It has been argued both ways whether the dulcian displaced the bass shawm or simply co-existed with it. The compact size of the dulcian made it more practical in many situations than the bass shawm, but the bass shawm itself appears to have emerged at about the same time as the bass dulcian, and the two instruments are often documented in the same musical environments. What is clear is that by the second half of the seventeenth century the new Baroque bassoon — built from several separable joints, with more keys and a finer-tuned bore — had begun to take over the dulcian’s roles, and by the early eighteenth century the dulcian itself had largely fallen out of use outside Iberian church music.

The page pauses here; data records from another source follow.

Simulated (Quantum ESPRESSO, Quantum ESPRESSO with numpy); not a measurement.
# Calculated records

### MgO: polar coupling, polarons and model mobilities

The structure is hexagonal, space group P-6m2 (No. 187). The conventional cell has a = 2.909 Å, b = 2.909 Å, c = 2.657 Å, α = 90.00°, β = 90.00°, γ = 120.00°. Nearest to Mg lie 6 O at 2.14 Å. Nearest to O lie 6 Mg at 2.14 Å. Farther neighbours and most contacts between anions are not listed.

Construction and Materials
A dulcian is generally made from a single piece of maple. The two parallel bores are drilled and reamed first, then connected at the foot, and only then is the outside of the wood planed down to its slender, slightly tapered profile. This single-piece construction is the dulcian’s most striking technical feature and the main visual point that distinguishes it from a bassoon, which is made from several separate joints. The reed is attached to the end of a metal bocal that inserts into the top of the smaller of the two bores, just as on a bassoon.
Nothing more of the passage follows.